French Socca Flatbread

A photo of Socca, a French flatbread.
Socca flatbread. I made it so the top half shows the broiling marks and the lower half does not so you get a sense of what it should look like. Photo by PattyCooks.

Diet

[x] Flexitarian + Omnivore
[x] Vegetarian + Pescatarian
[x] Vegan
[x] Gluten free
[x] Weight Maint
[O] Keto
[x] Mediterranean
[O] Lectin Avoidance: bean flour
[O] Oxalate Avoidance: chickpeas
[x] Purine Avoidance

French Socca Flatbread

A flatbread that is easy to make.

  • 1 C chickpea flour
  • 1 C water
  • 1 1/2 T oil
  • 1/2 t kosher salt
  • 1/2 t ground pepper
  1. First, gather all the ingredients, your cast iron pan, and set oven to 450F. Make sure the top oven rack is ~6” below broiler.
  2. Whisk the chickpea flour, water, olive oil, and salt together in a bowl. Let rest for ~30 min so the water is fully absorbed by the flour.
  3. Heat cast iron skillet in the oven ~5-10 min before cooking.
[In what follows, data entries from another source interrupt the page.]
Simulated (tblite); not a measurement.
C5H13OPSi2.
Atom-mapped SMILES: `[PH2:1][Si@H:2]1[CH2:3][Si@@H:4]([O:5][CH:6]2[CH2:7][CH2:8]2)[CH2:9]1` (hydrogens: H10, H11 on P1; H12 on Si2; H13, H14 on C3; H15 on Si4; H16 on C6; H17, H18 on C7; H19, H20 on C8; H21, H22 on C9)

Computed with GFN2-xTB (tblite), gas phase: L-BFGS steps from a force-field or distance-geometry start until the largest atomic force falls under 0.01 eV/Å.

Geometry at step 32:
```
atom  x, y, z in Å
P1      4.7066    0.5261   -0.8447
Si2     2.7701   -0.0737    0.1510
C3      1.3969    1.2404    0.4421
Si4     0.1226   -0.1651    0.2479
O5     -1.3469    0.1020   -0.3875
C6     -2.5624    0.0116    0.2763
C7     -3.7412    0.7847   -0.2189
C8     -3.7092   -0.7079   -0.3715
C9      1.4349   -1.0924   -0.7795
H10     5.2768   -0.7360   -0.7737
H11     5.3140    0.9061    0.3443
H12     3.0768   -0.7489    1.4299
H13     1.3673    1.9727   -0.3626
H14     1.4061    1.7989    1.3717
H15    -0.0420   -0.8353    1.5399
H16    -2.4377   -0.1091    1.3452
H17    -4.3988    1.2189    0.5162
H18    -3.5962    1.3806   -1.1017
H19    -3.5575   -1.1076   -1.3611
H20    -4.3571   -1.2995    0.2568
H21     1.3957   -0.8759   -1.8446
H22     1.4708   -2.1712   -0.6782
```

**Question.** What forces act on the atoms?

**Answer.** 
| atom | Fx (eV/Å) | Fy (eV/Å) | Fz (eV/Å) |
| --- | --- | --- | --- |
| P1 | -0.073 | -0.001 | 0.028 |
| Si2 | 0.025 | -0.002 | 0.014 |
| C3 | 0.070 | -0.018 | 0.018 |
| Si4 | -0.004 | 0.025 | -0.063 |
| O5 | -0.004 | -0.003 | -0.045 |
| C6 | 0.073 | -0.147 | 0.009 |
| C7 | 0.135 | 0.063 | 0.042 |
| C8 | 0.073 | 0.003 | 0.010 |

  4. Once the skillet is carefully removed from the oven, use your oven mit, set oven to broil.

  5. Add olive oil and swirl to coat the bottom of the skillet. Pour the batter into the center of the pan. Tilt so the batter coats the entire surface of the pan. Then place in the oven to broil for ~5 to 8 minutes until the top begins to blister and brown.

  6. If browning before the batter is firm, move the skillet to a lower oven rack until done.
  7. The socca should be fairly flexible in the middle but crispy on the edges.
  8. The French tend to make this more crepe-like than the Italian version so keep it thin. But remember, thin cooks fast so keep an eye on the batter as it cooks.

  9. Take out of the oven and use a spatula to work your way under the socca and ease it from the pan onto a cutting board. Slice it into wedges and serve.
  10. Toppings can vary: Sprinkle with salt and pepper, and drizzle with a little good olive oil and za’tar. Drizzle with honey and a bit of cinnamon for a sweet taste. Add fresh herbs or spices. Brush with good oil, pinch of salt, dried rosemary or thyme, and a crack of pepper.

This is an unleavened bread, ethnic street food from Nice,France; often served sweet as opposed to savory. In France this would be a very thin batter, almost like a crepe.

Storage: Socca is best immediately after baking, but can be refrigerated and re-toasted for up to 1 week.